Firms lack supply chain visibility as GDPR looms

More than half of companies lack visibility over subcontractors in their supply chains as GDPR nears, according to a survey.

The General Data Protection Regulation (GDPR) comes into force on 25 May, but a survey of 975 companies around the world by Deloitte found 57% believe they are not able to appropriately monitor subcontractors employed by third parties. Deloitte refers to these subcontractors as fourth and fifth parties. In addition, 21% of respondents felt unsure about their oversight measures.

Overall, only 2% regularly check the potential risks subcontractors pose at the further reaches of their organisations and 10% review solely those subcontractors deemed critical to the continuity of the business. 

It follows that 88% of organisations either depend on contractors to conduct subcontractor risk reviews, adopt an ad-hoc approach or they just do not have any relevant policy.

However, regular monitoring is going to be essential as the survey shows over half (53%) of respondents increasingly depend on third parties. 

Deloitte partner Kristian Park said: “With GDPR coming into force across Europe next month, organisations will already be looking with renewed focus at their third party structures. For some, there is still a way to go to implement adequate subcontractor management.

“Compliance with GDPR not only covers organisations themselves, but also the contractors and subcontractors they engage. Under the regulation, subcontractors representing fourth and fifth parties must be appropriately monitored.

“Whilst the specific responsibilities will depend on whether they’re considered a data ‘controller’ or ‘processor’, such responsibilities typically include demonstrating robust data security safeguards, and reporting data breaches within 72 hours.”
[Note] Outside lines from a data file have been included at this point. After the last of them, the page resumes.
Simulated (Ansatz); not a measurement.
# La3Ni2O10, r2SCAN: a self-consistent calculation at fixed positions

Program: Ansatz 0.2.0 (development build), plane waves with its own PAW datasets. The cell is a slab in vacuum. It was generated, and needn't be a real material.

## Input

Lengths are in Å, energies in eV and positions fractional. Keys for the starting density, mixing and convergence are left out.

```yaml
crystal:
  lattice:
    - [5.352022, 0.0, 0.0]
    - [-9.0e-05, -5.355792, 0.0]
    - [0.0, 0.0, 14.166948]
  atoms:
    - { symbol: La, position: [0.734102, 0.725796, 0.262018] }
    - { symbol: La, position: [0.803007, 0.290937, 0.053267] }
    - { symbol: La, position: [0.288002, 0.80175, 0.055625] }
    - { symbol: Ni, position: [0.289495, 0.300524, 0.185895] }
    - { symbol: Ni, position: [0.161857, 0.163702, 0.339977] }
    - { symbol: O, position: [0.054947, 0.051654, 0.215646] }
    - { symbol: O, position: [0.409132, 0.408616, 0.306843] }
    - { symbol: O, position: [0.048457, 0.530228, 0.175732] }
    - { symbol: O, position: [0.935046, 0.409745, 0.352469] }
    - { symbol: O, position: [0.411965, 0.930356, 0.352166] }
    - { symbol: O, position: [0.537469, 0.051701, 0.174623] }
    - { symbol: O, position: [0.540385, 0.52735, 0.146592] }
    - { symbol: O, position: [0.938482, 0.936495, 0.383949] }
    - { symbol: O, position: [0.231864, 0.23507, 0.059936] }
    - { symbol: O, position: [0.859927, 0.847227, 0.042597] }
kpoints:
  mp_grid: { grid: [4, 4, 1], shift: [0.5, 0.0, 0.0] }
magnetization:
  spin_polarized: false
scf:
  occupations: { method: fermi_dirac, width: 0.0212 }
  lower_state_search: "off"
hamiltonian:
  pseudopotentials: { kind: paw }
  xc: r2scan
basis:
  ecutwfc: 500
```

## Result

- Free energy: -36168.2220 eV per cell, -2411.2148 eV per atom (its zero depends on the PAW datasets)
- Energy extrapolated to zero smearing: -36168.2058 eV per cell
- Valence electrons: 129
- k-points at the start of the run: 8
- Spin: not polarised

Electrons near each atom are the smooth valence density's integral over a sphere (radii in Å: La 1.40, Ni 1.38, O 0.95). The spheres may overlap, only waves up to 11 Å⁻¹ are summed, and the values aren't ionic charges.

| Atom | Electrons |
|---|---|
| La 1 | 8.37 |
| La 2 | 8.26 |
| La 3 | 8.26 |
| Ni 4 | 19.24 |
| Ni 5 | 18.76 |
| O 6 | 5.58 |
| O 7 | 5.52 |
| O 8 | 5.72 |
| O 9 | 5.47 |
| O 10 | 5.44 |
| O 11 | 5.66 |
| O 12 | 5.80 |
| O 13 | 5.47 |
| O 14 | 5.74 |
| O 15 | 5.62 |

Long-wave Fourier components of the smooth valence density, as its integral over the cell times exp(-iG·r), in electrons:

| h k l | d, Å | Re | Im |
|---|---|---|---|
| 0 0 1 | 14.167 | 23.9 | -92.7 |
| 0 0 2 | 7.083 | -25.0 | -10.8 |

He added: “In the run up to 25 May, we’d expect to see more organisations make additional investments to adequately manage multiple layers of outsourcers.” 

GDPR will regulate the way companies and individuals collect, store and share data. The legislation, passed in 2016, aims to give citizens more control over their personal information, and organisations that rely on user data will face tough data protection requirements.

In the UK, the new rules will replace the 1998 Data Protection Act.